You can see all the chippy rhyolite in the foreground. Enough of that and insufficiently-prepared soles get tender.
This is also an excuse to insert a photo I’d managed to omit when I wrote about the petrified forest. My son is sitting on a petrified tree that had fallen over before petrifying. That portion on the left of him (his right) is the root structure. Here’s a close-up of that.
You can see the curve as the roots spread out. You could also still see the individual tree rings. Awesome.
On our descent, we headed down along that grassy area, and I was again able to be barefoot. There was a fine line between being able to be barefoot and resorting to being shod.
But back to the first time I put on footwear at the campsite. This was the first time I’d had footwear on in a long time. And it was mind-blowing (not in a good way).
We’ve talked before about how going barefoot increases one’s mindfulness. We’re back in touch with Nature. Our bodies are being used the way they were evigned to work.
[I’ve coined the word “evign” here. It is so easy to get intellectually lazy and say that the foot was “designed” to work a certain way, except that it wasn’t. What happened is that evolution selected among various foot configurations to come up with the “best” (or maybe I should say “most-mostly adequate”) solution for a walking biped with our evolutionary background and in the sort of environment (African plains) we developed in. So I’ve combined the word “evolve” and “design” to encompass all that.]

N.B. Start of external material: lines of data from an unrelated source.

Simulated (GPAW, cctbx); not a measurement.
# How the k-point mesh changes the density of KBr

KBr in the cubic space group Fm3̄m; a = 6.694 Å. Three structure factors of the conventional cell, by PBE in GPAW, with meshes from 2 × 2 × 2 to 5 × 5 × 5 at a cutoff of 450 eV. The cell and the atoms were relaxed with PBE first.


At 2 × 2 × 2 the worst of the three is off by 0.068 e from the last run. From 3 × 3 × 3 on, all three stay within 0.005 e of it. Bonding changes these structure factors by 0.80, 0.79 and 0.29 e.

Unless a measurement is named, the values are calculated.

When barefoot things are aligned the way they are supposed to be. The nerve endings are providing feedback the way that the body was evigned to accept and act most properly upon. This works its way up the joints so that they accept the stresses that they were evigned to handle.
Another part of mindfulness when barefoot is our nearly subconscious foot placement. We have a certain awareness of where we put our feet and our minds are constantly evaluating each step that we make for appropriateness. Our minds are working the way they were evigned to move us around, like two perfect gears perfectly meshing.
And as soon as I put on those sandals, that mindfulness was gone.
It wasn’t an “unmindfulness”, an absence of mindfulness. It was a “dismindfulness”. It was a discordant and disconnected unmindfulness. It was the ability to just tromp around without caring where I walked (or whether I ought to walk there) or how I placed my feet or what might be under my. It disconnected me from my roots and I really felt it. It was a discordant connection to my surroundings that was actually rather disorienting. It disconnected me from caring.
I found it profound, in a disturbing sort of way.
It was not only a separation from Nature, it was a separation from our nature.
The sad thing about it is, the longer I wore the sandals, the less it bothered me (until I went barefoot again and renewed my connections).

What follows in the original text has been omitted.